The Office of the Comptroller of the Currency has banned Wells Fargo’s former CEO from the industry and fined him and six other executives in connection with the bogus account scandal at the company’s retail bank, according to news reports.
In addition to agreeing to a ban from the banking industry, John Stumpf, the former CEO, agreed to pay a $17.5 million civil penalty as part of a settlement, Reuters writes.
Former human resources head Hope Hardison settled the OCC’s charges for $2.25 million and former chief risk officer Michael Loughlin settled for $1.25 million, according to the newswire. Five other former Wells Fargo executives, including former retail banking head Carrie Tolstedt, refused to settle, Reuters writes. Tolstedt could face a civil monetary penalty of up to $25 million, according to the newswire.
The bogus account scandal placed Wells Fargo under closer regulatory scrutiny and impacted its overall brand.
Discussing the sales scandals and the subsequent scrutiny from regulators during a call with analysts earlier this month, Wells Fargo’s new CEO and President Charles Scharf said the company had made “terrible mistakes.”

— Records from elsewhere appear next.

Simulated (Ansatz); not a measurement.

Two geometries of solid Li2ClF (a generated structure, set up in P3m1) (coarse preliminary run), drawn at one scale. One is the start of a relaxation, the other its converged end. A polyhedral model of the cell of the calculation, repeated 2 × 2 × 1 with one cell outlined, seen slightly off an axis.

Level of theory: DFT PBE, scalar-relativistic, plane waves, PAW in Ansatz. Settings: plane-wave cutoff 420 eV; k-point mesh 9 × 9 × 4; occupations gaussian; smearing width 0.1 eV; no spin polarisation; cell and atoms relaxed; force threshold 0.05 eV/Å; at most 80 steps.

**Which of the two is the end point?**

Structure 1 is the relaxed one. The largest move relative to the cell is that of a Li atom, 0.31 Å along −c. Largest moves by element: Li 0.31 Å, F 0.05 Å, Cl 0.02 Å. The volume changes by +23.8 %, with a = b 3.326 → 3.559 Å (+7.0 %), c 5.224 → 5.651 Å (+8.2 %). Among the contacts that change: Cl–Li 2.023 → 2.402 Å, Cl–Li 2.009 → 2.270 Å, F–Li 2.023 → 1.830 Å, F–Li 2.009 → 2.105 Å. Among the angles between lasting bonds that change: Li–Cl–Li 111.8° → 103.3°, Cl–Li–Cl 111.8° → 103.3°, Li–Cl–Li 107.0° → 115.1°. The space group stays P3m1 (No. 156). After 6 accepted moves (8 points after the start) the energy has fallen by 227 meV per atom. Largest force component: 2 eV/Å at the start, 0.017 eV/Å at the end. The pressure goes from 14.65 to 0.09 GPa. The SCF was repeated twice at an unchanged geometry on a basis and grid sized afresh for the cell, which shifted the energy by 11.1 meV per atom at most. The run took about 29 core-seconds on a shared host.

“We have not yet met our own expectations or the expectations of others. We must do what’s necessary to put these issues behind us,” said Scharf. He added that the company may further reorganize its management following his review of its various businesses.
“The path to success will be bumpy,” he said.
The OCC took a rare step in holding the senior executives personally accountable, Reuters writes. The civil penalty the regulator imposed to Stumpf is the largest it’s ever secured from an individual, according to the newswire.
Reuters could not reach Stumpf for comment, the newswire writes.
Stumpf had resigned from the firm in October 2016 following revelations that thousands of its employees opened millions of fake debit and credit accounts without the customers’ knowledge. The $185 million fine Wells Fargo paid that year was only the beginning of regulatory scrutiny that has since extended to most of the company’s business divisions, including its wealth management unit.
The company has paid out over $4 billion in fines and penalties since the 2016 revelations, according to Reuters.
Scharf issued a statement yesterday, saying that the “OCC’s actions are consistent with my belief that we should hold ourselves and individuals accountable.”
“They also are consistent with our belief that significant parts of the operating model of our Community Bank were flawed,” Scharf says in a statement.
He added that the firm would “not make any remaining compensation payments” to any of the executives fined until it reviews the filings.
The OCC’s investigation is still ongoing and may result in more charges, a person with knowledge of the matter tells Reuters. And the OCC isn’t the only one investigating Wells Fargo. The Department of Justice and the SEC both have ongoing investigations as well, the newswire writes.